So, van Basten, the best forward I’ve seen in the last 25 years, I salute your conduct. A lot of your players (Van der Saar excepted) have a lot of growing up to do, if they are to emulate your class of '88.

You are being sarcastic aren’t you? I mean that ref sucked donkeys. I don’t get to watch too much soccer, but even I could see that the ref didn’t have a handle on the game, at all. And the ref was Valentin Ivanov, btw.

Was that his fault, though? He was carding people left and right and they were still throwing dirty tackles and elbowing one another. Sometimes games get out of hand despite the best efforts of the referees.
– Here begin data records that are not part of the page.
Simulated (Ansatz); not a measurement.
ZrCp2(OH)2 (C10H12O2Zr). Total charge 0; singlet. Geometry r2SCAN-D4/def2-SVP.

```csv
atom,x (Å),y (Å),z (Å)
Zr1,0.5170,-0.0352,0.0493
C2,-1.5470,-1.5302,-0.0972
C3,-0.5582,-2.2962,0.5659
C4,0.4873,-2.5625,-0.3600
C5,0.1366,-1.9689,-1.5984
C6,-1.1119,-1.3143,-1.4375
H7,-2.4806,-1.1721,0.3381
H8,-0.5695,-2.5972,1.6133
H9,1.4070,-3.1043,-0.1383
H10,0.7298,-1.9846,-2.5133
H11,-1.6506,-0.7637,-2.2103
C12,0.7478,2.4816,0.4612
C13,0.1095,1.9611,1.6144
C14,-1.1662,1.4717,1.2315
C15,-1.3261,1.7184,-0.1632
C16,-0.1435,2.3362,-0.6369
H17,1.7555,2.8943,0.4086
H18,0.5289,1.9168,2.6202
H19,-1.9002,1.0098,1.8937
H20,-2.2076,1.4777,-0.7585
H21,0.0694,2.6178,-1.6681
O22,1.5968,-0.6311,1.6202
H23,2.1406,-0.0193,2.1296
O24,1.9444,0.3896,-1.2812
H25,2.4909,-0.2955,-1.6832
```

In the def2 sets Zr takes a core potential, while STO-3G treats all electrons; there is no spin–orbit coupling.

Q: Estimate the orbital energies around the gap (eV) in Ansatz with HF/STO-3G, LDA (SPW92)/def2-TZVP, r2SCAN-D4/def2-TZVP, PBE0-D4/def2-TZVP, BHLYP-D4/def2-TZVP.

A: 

Sometimes OTT refereeing is the last thing a match needs. Anyone who’s seen a bad-tempered Old Firm match will agree. A ref that doesn’t have a grip on the game will end up giving out silly cards, but also the fact that he isn’t in control encourages more of the same.

Seeing as nobody has commenred on the England v Ecuador game here’s my few comments about it…
England played their usual unimpressive game and yet managed to win again. I was hopeful that the new format they played would come off but with Lampard and Gerrard both out of touch it just didn’t work having Rooney on his own as a striker.
It seems harsh to criticise Beckham after scoring but he wasted free kick and corners all afternoon, and that is supposed to be his strength.
Personally I thought only Ashley Cole, Owen Hargreaves and possibly Michael Carrick deserved any credit. England were lucky that Ecuador seemed overawed by the occasion and were even worse than England.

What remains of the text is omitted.